Goldman Sachs has significantly increased its year-end 2026 gold price forecast to $5,400 per ounce, up from a previous projection of $4,900/oz. This bullish revision, announced on January 22, 2026, is driven by sustained safe-haven demand and ongoing diversification into gold by both private-sector investors and emerging market central banks.
The news follows a blistering rally for the precious metal. Gold surged 70% in 2025 and has continued its ascent into the new year, climbing over 11% in the first weeks of 2026. On Wednesday, January 21, COMEX gold prices hit a fresh record high of $4,890 per ounce. The GLD ETF, which tracks physical gold, mirrored this strength, rallying over 5% year-to-date and trading above key technical support levels.
Analysts cite a confluence of factors supporting gold's ascent. Persistent geopolitical tensions, particularly trade friction sparked by former US President Donald Trump's threats of tariffs on eight European nations over Greenland, initially fueled safe-haven flows. Although Trump later withdrew the tariff threat and announced a vague "framework" agreement, market uncertainty remains. German Finance Minister Lars Klingbeil cautioned against undue optimism, suggesting any renewed US-EU tensions could quickly reignite demand for gold.
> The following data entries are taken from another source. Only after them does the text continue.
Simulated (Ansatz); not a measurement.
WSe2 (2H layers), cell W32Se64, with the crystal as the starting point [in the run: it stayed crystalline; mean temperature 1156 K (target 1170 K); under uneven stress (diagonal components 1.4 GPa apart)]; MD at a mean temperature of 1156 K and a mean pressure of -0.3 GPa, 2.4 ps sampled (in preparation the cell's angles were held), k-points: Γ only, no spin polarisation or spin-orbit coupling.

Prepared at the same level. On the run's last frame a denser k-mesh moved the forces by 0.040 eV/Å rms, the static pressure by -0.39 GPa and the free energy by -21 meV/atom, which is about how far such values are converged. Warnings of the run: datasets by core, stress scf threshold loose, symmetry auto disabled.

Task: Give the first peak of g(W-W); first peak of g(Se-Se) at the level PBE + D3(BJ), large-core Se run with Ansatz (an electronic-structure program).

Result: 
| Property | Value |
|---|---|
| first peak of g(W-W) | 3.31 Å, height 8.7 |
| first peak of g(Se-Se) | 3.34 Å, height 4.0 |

Central bank activity is a cornerstone of the bullish thesis. Goldman Sachs projects an average of 60 tonnes of central bank buying in 2026, with emerging market institutions continuing to diversify reserves away from the US dollar. This "de-dollarization" push has contributed to a weaker dollar index, making gold cheaper for foreign currency holders. Furthermore, Goldman expects Western ETF holdings to increase, partly due to anticipated interest rate cuts by the US Federal Reserve.
"We assume private sector diversification buyers, whose purchases hedge global policy risks and have driven the upside surprise to our price forecast, don’t liquidate their gold holdings in 2026, effectively lifting the starting point of our price forecast," Goldman Sachs stated.
Ewa Manthey, commodities strategist at ING Group, echoed the sentiment, noting that expectations of rate cuts, geopolitical instability, and robust central-bank purchases create firm upside risk. She also highlighted investor concerns about central bank independence and rising US debt levels, which strengthen the "debasement trade" favoring hard assets like gold over currencies and bonds.
The market's focus now shifts to upcoming US economic data, including the PCE price index, and the Federal Reserve's next policy meeting. While higher rates could temporarily curb gold's gains, the overarching drivers of diversification and uncertainty are seen as dominant forces for 2026.